A Maryland woman is taking inspiration from an Oscar-winning movie to try to solve the decades-old murder mystery of her twin sister. Twenty-three-year-old college student Jody LeCornu was shot outside Baltimore in 1996. Now her sister hopes billboard ads will help find the killer.
Jenny Carrieri admits she has lost time with her husband and children while consumed in her sister's case. Carrieri told CBS News' Errol Barnett that no one knew her twin sister better than she did. On a snowy March day in 1996 LeCornu went to a bar with some friends after a fight with her boyfriend. Around 4 a.m. she gave someone a ride home, bought more alcohol and made phone calls from a store parking lot.
"That whole night was very out of character for her," Carrieri said. "She never would have done that. Gone to sit in a dark parking lot."
According to police, a witness at a gas station saw a man in a white BMW approach LeCornu's car. The two spoke but as LeCornu began to drive away, the suspect shot her through her car's rear passenger window – severing her spine. LeCornu then somehow drove across the street.
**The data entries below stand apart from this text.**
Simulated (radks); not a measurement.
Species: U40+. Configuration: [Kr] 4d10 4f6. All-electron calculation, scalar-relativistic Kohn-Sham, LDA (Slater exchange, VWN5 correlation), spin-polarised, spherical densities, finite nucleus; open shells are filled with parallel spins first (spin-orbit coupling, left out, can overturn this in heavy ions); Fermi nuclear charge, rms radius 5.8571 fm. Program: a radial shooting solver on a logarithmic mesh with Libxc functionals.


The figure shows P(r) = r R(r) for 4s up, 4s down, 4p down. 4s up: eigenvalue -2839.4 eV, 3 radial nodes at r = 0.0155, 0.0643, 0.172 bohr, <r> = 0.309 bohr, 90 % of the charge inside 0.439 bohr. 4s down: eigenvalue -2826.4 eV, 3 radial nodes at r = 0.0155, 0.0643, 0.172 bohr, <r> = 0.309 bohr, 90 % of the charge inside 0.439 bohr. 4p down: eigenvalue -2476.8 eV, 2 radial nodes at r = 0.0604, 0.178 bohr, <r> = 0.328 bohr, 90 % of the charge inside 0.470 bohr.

"Once she stopped, he drove up to her car and got out and I think she had died at that point. The witnesses said he reached over her body put her car in park and took something out of it," Carrieri said.
Now, 23 years later with no leads, Carrieri is desperate for answers. Inspired by the Oscar-winning film "Three Billboards Outside Ebbing, Missouri," Carrieri is putting up a series of her own and offering $100,000 to anyone who can help find her sister's killer.
Corporal Shawn Vinson is with the Baltimore County Police Department.
"Right now we're comfortable saying we don't have any leads," said Corporal Shawn Vinson of the Baltimore County Police Department. "I don't want to say exactly what evidence we have and what we don't have."
He added, "We want to be held accountable … Any information that we do receive, though, we are going to follow up on."
For Carrieri, solving her twin's murder means finding peace. "Please come forward, this is just ripping me apart."
Carrieri said her family has sued for access to the autopsy report or the original police report. We also tried to track down that information and were told by the state attorney's office it won't release the documents because it's an active investigation.